The energy redistribution matrix files (RMF) and the ancillary response files (ARF) were created using the xisrmfgen and xissimarfgen tools, respectively. ARFs were created separately for the cluster emission and for the sky background. As the cluster brightness distribution model, we used a simulated image based on the best-fit surface brightness profile model obtained from XMM-Newton PN data (see Sect. 5.3). For the sky background we used a uniform brightness distribution.

We created the particle-induced instrumental background (NXB) spectra using the xisnxbgen tool version from 2008 March 8, which uses collected night Earth data. The tool uses the revised geomagnetic cut-off-rigidity (COR2) as the NXB indicator (see Tawa et al. 2008). The generated NXB spectra were subsequently subtracted from the cluster data.

3. Spectral analysis issues

3.1. General

Unless stated otherwise, we modeled the cluster emission spectra using a single temperature MEKAL model, absorbed by the WABS model with NH = 1.3 × 1020 cm-2 (Kalberla et al. 2005). We used the abundance table of Anders & Grevesse (1989) and the XSPEC version 12.5.1n. We excluded photons with energy above 7 keV and below 0.4 keV due to background (see below) and to minimise the XIS contamination problems. We binned the spectra to contain a minimum of 100 counts per bin. The emission from the central region is complicated due to cooling and the presence of a bright AGN (Takizawa et al. 2003), while the outer region is problematic due to relatively stronger background. Thus, in this work we analysed only the annular region at a distance of 3–6 arcmin from the cluster center.

3.2. Non-X-ray background

The Non-X-ray-background emission, NXB, is below 10% of the cluster signal at the low end of our energy range (0.4 keV). Towards the highest energies, the cluster signal decreases following the decreasing effective area while the NXB emission remains relatively constant, until it rapidly increases above photon energies of 7 keV (see Fig. 1). At the highest photon energies (7.0 keV) in our adopted range, the NXB reaches a level of 30% of the cluster signal. Above 7 keV the instrumental Ni line emission exceeds the cluster signal.
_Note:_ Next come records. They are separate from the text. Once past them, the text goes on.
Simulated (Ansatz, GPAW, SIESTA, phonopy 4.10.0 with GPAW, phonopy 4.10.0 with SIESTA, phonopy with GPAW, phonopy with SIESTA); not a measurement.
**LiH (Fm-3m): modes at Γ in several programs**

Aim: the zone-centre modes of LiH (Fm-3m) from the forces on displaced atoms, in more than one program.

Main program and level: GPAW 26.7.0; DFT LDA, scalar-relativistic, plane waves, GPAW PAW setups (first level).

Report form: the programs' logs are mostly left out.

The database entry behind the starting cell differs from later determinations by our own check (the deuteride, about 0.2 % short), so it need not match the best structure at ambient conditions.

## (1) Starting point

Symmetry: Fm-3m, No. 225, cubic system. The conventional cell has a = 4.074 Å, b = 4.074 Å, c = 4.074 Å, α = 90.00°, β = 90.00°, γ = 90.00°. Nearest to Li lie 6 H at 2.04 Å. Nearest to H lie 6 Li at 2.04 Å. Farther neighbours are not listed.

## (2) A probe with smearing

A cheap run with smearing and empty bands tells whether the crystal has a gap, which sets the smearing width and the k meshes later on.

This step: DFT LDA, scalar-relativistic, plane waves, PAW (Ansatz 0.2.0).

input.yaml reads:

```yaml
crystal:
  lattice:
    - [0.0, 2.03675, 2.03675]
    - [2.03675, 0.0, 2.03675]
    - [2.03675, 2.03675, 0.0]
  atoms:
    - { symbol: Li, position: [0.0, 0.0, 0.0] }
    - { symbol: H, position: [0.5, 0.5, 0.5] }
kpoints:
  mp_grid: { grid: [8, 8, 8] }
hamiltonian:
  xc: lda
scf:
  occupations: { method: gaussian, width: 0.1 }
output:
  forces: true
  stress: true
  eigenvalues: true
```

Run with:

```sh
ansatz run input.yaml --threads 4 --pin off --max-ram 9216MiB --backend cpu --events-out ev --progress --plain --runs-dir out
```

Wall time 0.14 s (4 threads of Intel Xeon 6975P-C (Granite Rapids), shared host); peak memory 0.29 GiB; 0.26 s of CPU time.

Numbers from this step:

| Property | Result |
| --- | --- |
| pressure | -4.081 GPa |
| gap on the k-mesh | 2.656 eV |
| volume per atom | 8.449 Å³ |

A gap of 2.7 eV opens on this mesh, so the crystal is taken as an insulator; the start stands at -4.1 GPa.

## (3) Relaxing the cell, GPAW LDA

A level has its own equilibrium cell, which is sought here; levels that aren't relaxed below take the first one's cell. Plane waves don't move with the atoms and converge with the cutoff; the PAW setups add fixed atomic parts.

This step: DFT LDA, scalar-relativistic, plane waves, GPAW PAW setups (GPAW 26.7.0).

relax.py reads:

Tawa et al. (2008) examined the reproducibility of the non-X-ray background modeling using several different methods. The one relevant to the current public version of the NXB modeling (the usage of the anti-correlation of NXB with the revised cut-off-rigidity COR2) reproduces the NXB data in the 1–7 keV band for a 50 ks exposure within 2–3% accuracy. Thus, the maximal relative effect in the background-subtracted signal in any of our channels due to NXB modeling uncertainty is less than 1%, i.e. negligible.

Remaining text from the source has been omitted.